Sunday, January 24, 2010

Sunday Painting: Golden Greenbelt


While some watch football, others paint. I think I have completed this piece.

Wednesday, January 20, 2010

Resolving Issues


Painting today began with my gull painting. I could tell I was not in harmony with that so I switched to the canvas above. I made some good progress though I think something is still not quite grabbing me. The storm rages on. I will sleep on this and come back to it again.

Monday, January 18, 2010

Painting Sketch

Today I was back in the studio painting working on my Coastal Vallemar piece. Do you ever get to that point where you wish you could press the undo button and get back to where you were before? That is how I felt today when I was struggling to get just the right intensity on the foreground weeds. The more I worked, the less sure I was. That was when it was time to loosen up with the above sketch. I grabbed a 8" x 10" canvas and decided to do the piece above as quickly as possible.


Sunday, January 17, 2010

Untitled Coastal Vallemar Painting

I've been working on this 20" x 10" oil on canvas for the last week or so. I'm feeling it is almost finished. Alternately, I have been working on my gull painting I started in November. It's interesting to work on a nearly monochromatic painting along with this color rich piece. I keep gravitating to the sun filled colorful pieces rather than the more somber coastal gray day paintings.

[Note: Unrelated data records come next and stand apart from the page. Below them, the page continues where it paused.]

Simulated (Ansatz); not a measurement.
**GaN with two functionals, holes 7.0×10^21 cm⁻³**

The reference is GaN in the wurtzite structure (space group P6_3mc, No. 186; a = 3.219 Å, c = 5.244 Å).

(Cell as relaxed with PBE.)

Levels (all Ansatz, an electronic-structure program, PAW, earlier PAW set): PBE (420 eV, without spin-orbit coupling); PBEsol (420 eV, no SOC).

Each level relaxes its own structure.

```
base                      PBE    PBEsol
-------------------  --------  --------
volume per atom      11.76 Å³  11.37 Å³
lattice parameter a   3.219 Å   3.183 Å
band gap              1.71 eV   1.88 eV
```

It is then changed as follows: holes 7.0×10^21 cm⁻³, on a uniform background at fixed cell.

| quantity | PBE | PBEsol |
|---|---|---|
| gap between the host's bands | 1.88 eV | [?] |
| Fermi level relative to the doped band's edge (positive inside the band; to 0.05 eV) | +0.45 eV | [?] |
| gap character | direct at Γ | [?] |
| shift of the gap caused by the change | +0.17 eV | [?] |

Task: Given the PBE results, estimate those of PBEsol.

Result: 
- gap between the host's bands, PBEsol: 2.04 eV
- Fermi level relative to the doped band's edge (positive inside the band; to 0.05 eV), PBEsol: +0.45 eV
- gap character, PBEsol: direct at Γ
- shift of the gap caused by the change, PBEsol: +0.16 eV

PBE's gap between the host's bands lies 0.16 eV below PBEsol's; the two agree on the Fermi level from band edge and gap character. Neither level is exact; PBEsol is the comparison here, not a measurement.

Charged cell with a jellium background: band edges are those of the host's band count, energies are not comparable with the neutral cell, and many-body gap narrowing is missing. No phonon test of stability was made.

Meanwhile, I studied the gull paintings by renowned Swedish Artist, Lars Jonsson last night in his new book that displays fabulous paintings in oils and watercolors expertly executed in beautiful simplicity in the field. It also shows drawings from his sketch books which are his field notes.

Sunday, January 3, 2010

New Year's Inspiration

Today I hiked from Vallemar out around the water treatment plant across the hills of Mori Point looking for new inspiration. It was a lovely day and there were quite a few hikers out, but still peaceful enough for me to find my own quiet connection with my surroundings.



It almost seemed like spring with the willows beginning to form buds.



Above Mori Point I found new horizons for new art.
It was a revitalizing walk.


Old concrete highway dividers, an enviornmental eyesore on beautiful Mori Point, became a canvas of textural painted sculpture against the natural backdrop. As beautiful as they are, they still look foreign against the eroding hillside above it. They seem to have been planted by aliens.





Speaking of aliens... well actually native frogs... I was completely baffled by invisible singing frogs. When I got to the spot where they seemed to be, suddenly the frogs became silent. I looked and looked and they were absolutely nowhere to be seen. Is it possible they were burrowed underground?